[proofplan]
We equip $S_k(SL_2(\mathbb{Z}))$ with the Petersson inner product and use the standard Hecke-theoretic facts that the [Hecke operators preserve cusp forms](/theorems/4245), are self-adjoint for this inner product, and satisfy the usual multiplication relations. Since the space is finite-dimensional, the commuting normal operators generated by the prime-index Hecke operators admit a common orthogonal eigenbasis by the finite-dimensional simultaneous spectral theorem. The Hecke relations then imply that each vector in this basis is an eigenvector for every $T_n$. Finally, the Fourier-coefficient formula for $T_n$ shows that a nonzero level-one Hecke eigenform has nonzero first Fourier coefficient, so it can be normalized by scaling.
[/proofplan]
[step:Put the cusp form space in finite-dimensional Hermitian form]
Let
\begin{align*}
V := S_k(SL_2(\mathbb{Z}))
\end{align*}
be the complex [vector space](/page/Vector%20Space) of cusp forms of weight $k$ and level one. This space is finite-dimensional by the standard finite-dimensionality theorem for spaces of modular forms (citing a result not yet in the wiki: finite-dimensionality of spaces of modular forms).

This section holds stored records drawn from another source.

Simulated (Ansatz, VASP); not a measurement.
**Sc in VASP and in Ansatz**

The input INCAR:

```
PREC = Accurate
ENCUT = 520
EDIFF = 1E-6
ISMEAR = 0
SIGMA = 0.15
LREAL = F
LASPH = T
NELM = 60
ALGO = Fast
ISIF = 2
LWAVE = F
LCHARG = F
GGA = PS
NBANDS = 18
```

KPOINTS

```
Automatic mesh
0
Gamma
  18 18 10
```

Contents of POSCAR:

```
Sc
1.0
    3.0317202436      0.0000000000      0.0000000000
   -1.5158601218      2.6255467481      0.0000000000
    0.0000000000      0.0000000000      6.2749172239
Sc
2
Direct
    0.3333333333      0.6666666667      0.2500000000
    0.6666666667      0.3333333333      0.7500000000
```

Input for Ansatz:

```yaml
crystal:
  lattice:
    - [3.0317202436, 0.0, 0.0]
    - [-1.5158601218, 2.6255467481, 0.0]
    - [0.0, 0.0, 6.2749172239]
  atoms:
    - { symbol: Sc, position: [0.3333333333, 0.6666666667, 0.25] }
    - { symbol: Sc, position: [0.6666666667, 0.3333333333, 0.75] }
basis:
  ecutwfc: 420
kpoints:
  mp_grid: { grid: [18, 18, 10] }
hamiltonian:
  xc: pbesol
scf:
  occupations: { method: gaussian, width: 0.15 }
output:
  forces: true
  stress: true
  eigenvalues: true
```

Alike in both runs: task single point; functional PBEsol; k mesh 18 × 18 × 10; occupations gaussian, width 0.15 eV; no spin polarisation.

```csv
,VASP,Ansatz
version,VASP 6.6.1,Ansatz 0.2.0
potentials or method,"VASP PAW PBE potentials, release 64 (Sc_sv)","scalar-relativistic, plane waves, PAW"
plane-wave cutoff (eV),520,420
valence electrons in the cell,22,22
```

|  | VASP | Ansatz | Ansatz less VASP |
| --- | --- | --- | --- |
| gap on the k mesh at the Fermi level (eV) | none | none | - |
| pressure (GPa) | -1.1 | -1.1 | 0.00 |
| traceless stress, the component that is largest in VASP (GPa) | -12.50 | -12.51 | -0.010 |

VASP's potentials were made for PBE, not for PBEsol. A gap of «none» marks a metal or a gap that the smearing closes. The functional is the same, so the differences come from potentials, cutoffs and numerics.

Let $\mathcal{F} \subset \mathbb{H}$ be a measurable fundamental domain for the action of $SL_2(\mathbb{Z})$ on the upper half-plane $\mathbb{H}$. Define the hyperbolic measure $\mu_{\mathrm{hyp}}$ on $\mathbb{H}$ by
\begin{align*}
d\mu_{\mathrm{hyp}}(z) := y^{-2}\,d\mathcal{L}^2(x,y),
\end{align*}
where $z = x + iy$ and $\mathcal{L}^2$ denotes two-dimensional Lebesgue measure on $\mathbb{R}^2$. The Petersson inner product on $V$ is the Hermitian form
\begin{align*}
(\cdot,\cdot)_{\mathrm{Pet}}: V \times V &\to \mathbb{C}, \\
(f,g) &\mapsto \int_{\mathcal{F}} f(z)\overline{g(z)}\,y^k\,d\mu_{\mathrm{hyp}}(z).
\end{align*}
For cusp forms this integral converges, and $(\cdot,\cdot)_{\mathrm{Pet}}$ is positive definite. Thus $V$ is a finite-dimensional Hermitian [inner product space](/page/Inner%20Product%20Space).
[guided]
The first point is to put the problem into finite-dimensional linear algebra. Define
\begin{align*}
V := S_k(SL_2(\mathbb{Z})).
\end{align*}
The standard finite-dimensionality theorem for spaces of modular forms says that $V$ is finite-dimensional over $\mathbb{C}$ (citing a result not yet in the wiki: finite-dimensionality of spaces of modular forms).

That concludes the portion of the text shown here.